Why ground squirrels turn into ninjas over nothing

Whipping its tail may indicate a squirrel is ready for an attack. Video by Rulon Clark/YouTube

In a standoff with a rattlesnake, the California ground squirrel stares down its opponent. It might kick sand at the snake, whipping its fuzzy tail back and forth in a “come and get me” taunt. The snake lunges and the squirrel leaps into the air, twisting its furry body like a ninja. The squirrel successfully dodges the attack and warns fellow squirrels of the snake with its display.

But ground squirrels also sometimes flip out over harmless rocks, sticks and leaves. Why?

When facing a predator, these air gymnastics make sense, says researcher Rulon Clark at San Diego State University. Whipping its tail back and forth signals to the snake and other squirrels that the predator has been spotted, ruining the element of surprise for the snake, Clark says.
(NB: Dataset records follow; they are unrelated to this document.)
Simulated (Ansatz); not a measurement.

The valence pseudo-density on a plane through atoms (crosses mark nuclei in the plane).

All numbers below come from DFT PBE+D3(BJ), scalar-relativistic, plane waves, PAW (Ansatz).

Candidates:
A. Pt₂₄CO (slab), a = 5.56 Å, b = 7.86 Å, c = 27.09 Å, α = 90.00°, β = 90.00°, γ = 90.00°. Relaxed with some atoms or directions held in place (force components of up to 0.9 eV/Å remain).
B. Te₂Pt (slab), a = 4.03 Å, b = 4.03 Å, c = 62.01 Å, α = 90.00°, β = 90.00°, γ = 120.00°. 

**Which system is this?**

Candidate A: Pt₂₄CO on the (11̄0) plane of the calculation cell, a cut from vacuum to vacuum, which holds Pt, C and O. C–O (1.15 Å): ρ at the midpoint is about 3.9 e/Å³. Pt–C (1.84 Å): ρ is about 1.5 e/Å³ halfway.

But Clark and his team believe that tail-whipping is not a taunt, but a sign of an alert squirrel — one that could flip out at the slightest surprise.

Clark’s team set up an experiment using a cork on a spring, the kind that normally launches fake snakes from cans in children’s toys. They set their squirrel-scaring device in areas where snakes had not been spotted and in places where snakes lived. Then they watched how squirrels reacted to their fake attack. The results of their study are published in the upcoming edition of the journal Behavioral Ecology.

In the areas where snakes hadn’t been seen, squirrels dined peacefully and barely flipped their tails. When the cork launched at them, they turned and scurried — no ninja moves.

But the squirrels eating where snakes had been spotted aggressively whipped their tails back and forth. And when the cork popped, more than half flipped into the air in a full ninja evasive maneuver.

“All four legs came off the ground and their tails were torquing around,” Clark says in an interview with Science News.

This tail-flipping could be a warning to predators that the squirrel is ready for an attack, and therefore not an easy target, Clark says.